To highlight the Association of Southeast Asian Nations’ (ASEAN) role in increasing competitiveness, creating a single market and production base, and promoting equitable economic development, the Philippine Information Agency (PIA) Region 10 held the ASEAN Barangay and Multi-Sectoral Fora on April 26 in Baroy and Tubod towns, Lanao del Norte.
“Importante nga makigkuyog ta sa ASEAN kay ang pagtaas sa ekonomiya sa ASEAN, mao pud ang pagtaas sa ekonomiya sa Pilipinas (It is important that we go along with ASEAN because the increase of economy in ASEAN would also mean economic increase in the Philippines),” PIA Director General Harold Clavite said.
Currently, ASEAN is named as the 7th largest economy in the world with a collective income of $2.3 trillion. “We are expected to be the 4th largest economy in the world by 2030,” the director general shared.
With the acceleration of the ASEAN economy, time will come when no one will be suffering from poverty because the primary goal of the ASEAN is to improve the lives of its citizens.
Aside from boosting the economy, Clavite stressed that with ASEAN, infrastructure connectivity for easier access to the neighboring countries, scholarship opportunities, and peace and security will be easily established.
Way to economic development
To further emphasize the economic direction of the country years from now, Engr. Nestor Lisondra, chief economic development specialist of National Economic Development Authority (NEDA)-X, shared the 25-year vision of the Philippines through the Ambisyon Natin 2040, which could be a basis for unity among Filipinos, especially at this time.
“It is envisioned to be an anchor for development planning across administrations, and a guide for engaging with international development partners,” Lisondra said.
NEDA’s simplest summation of Ambisyon Natin 2040 is, “Matatag, maginhawa at panatag na buhay para sa lahat (Strongly rooted, comfortable life for all).”

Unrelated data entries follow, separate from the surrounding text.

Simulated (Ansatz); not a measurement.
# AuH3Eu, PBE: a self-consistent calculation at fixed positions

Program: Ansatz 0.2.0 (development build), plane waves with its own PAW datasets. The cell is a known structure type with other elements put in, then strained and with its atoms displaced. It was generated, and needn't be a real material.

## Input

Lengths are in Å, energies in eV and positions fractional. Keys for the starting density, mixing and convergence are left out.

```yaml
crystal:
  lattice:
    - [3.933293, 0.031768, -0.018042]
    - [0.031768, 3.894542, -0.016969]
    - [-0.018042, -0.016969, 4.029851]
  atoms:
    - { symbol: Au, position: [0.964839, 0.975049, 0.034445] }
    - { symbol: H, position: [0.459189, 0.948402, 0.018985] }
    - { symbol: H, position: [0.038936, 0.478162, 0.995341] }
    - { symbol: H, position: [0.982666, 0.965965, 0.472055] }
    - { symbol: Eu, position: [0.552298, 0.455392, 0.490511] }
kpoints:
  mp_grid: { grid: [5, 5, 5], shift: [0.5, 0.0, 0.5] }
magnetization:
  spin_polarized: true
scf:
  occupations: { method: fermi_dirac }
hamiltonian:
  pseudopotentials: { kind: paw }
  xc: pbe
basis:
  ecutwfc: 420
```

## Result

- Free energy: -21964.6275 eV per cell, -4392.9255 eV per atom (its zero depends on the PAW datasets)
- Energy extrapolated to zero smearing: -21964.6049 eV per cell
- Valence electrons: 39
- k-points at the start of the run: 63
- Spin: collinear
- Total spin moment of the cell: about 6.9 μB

Hence, the vision for the country by 2040 is a prosperous, predominantly middle-class society where no one is poor. The people will enjoy long and healthy lives, are smart and innovative and will live in a high-trust society.
Working on security and peace
During the fora, Commissioner Mussolini Sinsuat Lidasan of the Bangsamoro Transition Committee shared on the normalization track of the Comprehensive Agreement on the Bangsamoro saying that it is “the process whereby communities can achieve their desired quality of life, which includes the pursuit of sustainable livelihood and political participation within a peaceful deliberative society.”
Lisondra also stressed that normalization will simultaneously happen alongside the roadmap towards the creation of the Bangsamoro and it aims to ensure human security in the Bangsamoro.
To realize such goal, the Task Force for Decommissioned Combatants and their Communities (TFDCC) held several activities like the Values Transformation Training, remedial literary classes under the Department of Education and skills training through the Technical Education and Skills Development Authority (TESDA).
Various socioeconomic programs for the decommissioned combatants and their communities were also provided such as the distribution of farming and fishery assistance by the Department of Agriculture (DA), installation of water systems, facilitation of delayed birth registration of decommissioned combatants through the Philippine Statistics Authority, and conduct of Alternative Learning System (ALS).
With all the efforts of the government to achieve peace, Lisondra urged everyone to own the peace process as working for peace is always a joint effort between the government and the people.
The ASEAN community envisions a peaceful, stable and resilient community with enhanced capacity to respond effectively to challenges by 2025. Hence, the PIA along with its partner agencies step up the ASEAN awareness to educate community members on the role of the international community, its relevance and potential benefits to the people.(RTP/PIA10)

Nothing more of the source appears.